Philanthropic endurance athlete set to compete in the world’s toughest bike race – twice

Philanthropic endurance athlete set to compete in the world’s toughest bike race - twice
Philanthropic endurance athlete set to compete in the world’s toughest bike race - twice

In a year of hardship, tragedy and loss for so many, South African amateur endurance athlete, Guy Jennings (Kommetjie), has decided to double down on The Munga mountain bike race in a quest to raise funds for the non-profit organisation #pumpforpeace. Considered the toughest mountain bike race on earth, the 2020 Munga from Bloemfontein to Cape Town will run from 2 to 7 December, and once completed, Jennings will turn around and complete the route again within a similar timeframe.

The almost-56-year-old competitor aims to raise R56 000 during this 2 200km round trip which will go towards building a ‘pump track’ – a recreational biking track – for children residing in the Langa township of Cape Town.

“I truly believe that sport can change children’s lives in areas of poverty, and give hope and a healthy, active alternative to crime and drugs,” explained Jennings. “Seeing children having fun on a bike is the most natural, wonderful thing in the world, and I aim to help give this gift to as many kids as possible in Langa.”

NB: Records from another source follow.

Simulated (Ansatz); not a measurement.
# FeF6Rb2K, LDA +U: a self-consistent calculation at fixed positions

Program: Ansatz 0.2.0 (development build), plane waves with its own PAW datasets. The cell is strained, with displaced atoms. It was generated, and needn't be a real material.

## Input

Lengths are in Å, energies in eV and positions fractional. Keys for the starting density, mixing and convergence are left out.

The track is being constructed by #pumpforpeace, a global NPO initiated by Velosolutions that constructs pump tracks in various communities as a way to encourage unity through sport. The City of Cape Town has allocated land and 50% of costs for construction of the track at Langa Sport Centre, with the international-level track able to host a Red Bull World Cup Qualifying race.

This will be Jennings’ fourth Munga, which traverses the harsh South African landscape and forces riders to endure some of the world’s most testing biking conditions. During the race, temperatures have reached 50 degrees with riders navigating heavily rutted roads, facing the infamous south-easter, and competing with very limited sleep.

However, Jennings thrives on such endurance sports, having competed in 11 Comrades Marathons, and three 7-Day Desert Runs. His love for exploring new territories has also seen him completing the 230-kilometre Jungle Ultra Marathon through the Peruvian Amazon Rainforest, as well as the world’s longest winter ultra-marathon – The Iditarod Trail Invitational in Alaska.

After an injury which prompted a double hip replacement, Jennings swopped out running for cycling and started riding competitively in 2010. Alongside his Munga cycles he has gone on to complete four Cape Epics. In 2019, Jennings was also the first South African to complete the 1 700km long Silk Road Mountain Race. His passion for endurance sport is rivalled only by his passion for fundraising, with Jennings having competed in the 56km Rhodes Trail Run in a full polar bear suit – twice – to raise funds for the local school.

“After months of lockdown, I’m really looking forward to getting out in this beautiful country and competing in the Munga for a truly worthwhile cause,” said Jennings. “It has been a trying year for many, and I hope this will, in some way, provide a measure of happiness and hope for others.”